The Board appeared to find all but the repairs to furniture and park benches and the building of picnic tables to be "construction". The Board made reference to the earlier cases and commented:
- ... Where an article is affixed to the land, even slightly, such article is to be considered as part of the land and work in connection with such an article would fall within the definition of construction industry. Work on chattels, of course, is not work which falls within the construction industry.
Also of some interest, although of no binding effect, are two cases involving the display industry itself. In Disney Display, Board File No. 2000-80-R, released December 24, 1981, the Carpenters' applied for certification under the construction industry provisions of the Act for its usual craft unit of employees involved in the same business of the respondent as is before us now. Early in that application, the Carpenters' Union withdrew its contention that the work was "construction" and asked to have its application converted to a general one. And in I. A. Wilson, [1983] OLRB Rep. July 1080, the Board itself found the business of the employer not to be "construction", although it appears that there the involvement in on-site installation may have been "rare".

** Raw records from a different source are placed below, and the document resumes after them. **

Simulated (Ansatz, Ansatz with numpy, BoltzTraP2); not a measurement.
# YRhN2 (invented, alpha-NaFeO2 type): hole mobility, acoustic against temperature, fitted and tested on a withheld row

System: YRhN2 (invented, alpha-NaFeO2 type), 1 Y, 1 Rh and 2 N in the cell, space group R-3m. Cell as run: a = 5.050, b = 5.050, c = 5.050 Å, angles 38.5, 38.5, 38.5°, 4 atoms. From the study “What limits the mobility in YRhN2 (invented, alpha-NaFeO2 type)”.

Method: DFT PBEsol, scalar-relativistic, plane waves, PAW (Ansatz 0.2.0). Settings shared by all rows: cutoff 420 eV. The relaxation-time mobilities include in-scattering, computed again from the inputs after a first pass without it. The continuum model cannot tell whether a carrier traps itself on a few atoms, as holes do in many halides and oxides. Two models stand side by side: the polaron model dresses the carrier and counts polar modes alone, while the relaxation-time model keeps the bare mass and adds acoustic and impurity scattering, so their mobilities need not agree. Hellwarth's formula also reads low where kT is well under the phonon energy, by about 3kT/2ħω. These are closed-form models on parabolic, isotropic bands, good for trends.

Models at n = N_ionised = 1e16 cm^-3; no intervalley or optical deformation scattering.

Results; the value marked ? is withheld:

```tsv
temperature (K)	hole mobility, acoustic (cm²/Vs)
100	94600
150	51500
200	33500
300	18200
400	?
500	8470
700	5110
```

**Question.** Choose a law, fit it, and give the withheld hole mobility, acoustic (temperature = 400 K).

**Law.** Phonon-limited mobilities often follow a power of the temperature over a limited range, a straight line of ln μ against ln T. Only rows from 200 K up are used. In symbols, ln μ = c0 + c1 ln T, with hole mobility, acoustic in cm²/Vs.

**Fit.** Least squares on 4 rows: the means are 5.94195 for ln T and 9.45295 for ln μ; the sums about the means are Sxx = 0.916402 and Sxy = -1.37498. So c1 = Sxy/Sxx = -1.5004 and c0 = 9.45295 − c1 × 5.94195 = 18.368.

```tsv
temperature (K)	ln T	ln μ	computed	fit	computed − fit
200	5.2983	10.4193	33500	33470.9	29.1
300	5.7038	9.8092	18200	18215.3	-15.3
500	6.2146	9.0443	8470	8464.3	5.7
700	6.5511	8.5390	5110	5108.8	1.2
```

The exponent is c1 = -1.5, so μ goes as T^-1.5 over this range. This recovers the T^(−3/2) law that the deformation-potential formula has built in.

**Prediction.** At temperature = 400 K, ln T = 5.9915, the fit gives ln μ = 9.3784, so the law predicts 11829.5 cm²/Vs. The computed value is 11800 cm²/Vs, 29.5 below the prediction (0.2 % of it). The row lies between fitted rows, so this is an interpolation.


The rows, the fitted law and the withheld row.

- The question of what is "construction", the jurisprudence shows, can be a difficult one where the activity in dispute approaches the border areas of the definition. In that situation, the historical perspective of the parties may be entitled to some degree of weight in the course of the Board making its determination. (Compare the comments of the Board on making "sector" determinations in West York Construction, [1983] OLRB Rep. Dec. 2132.) Here the parties have for some years dealt with each other with respect to employing labourers for the work in question by applying the terms of the Exhibit and Display Association of Canada collective agreement. There has, of course, been in the industrial, commercial and institutional sector province-wide bargaining for the various trades in this province since 1978, with the requirement now set out in section 146 of the Labour Relations Act for a single collective agreement negotiated through the "employer and employee bargaining agencies". Section 146 provides:
146.-(1) An employee bargaining agency and an employer bargaining agency shall make only one provincial agreement for each provincial unit that it represents.
(2) On and after the 30th day of April, 1978 and subject to sections 139 and 145, no person, employee, trade union, council of trade unions, affiliated bargaining agent, employee bargaining agency, employer, employers' organization, group of employers' organizations or employer bargaining agency shall bargain for, attempt to bargain for, or conclude any collective agreement or other arrangement affecting employees represented by affiliated bargaining agents other than a provincial agreement as contemplated by subsection (1), and any collective agreement or other arrangement that does not comply with subsection (1) is null and void.
(3) Every provincial agreement shall provide for the expiry of the agreement on the 30th day of April calculated biennially from the 30th day of April, 1978.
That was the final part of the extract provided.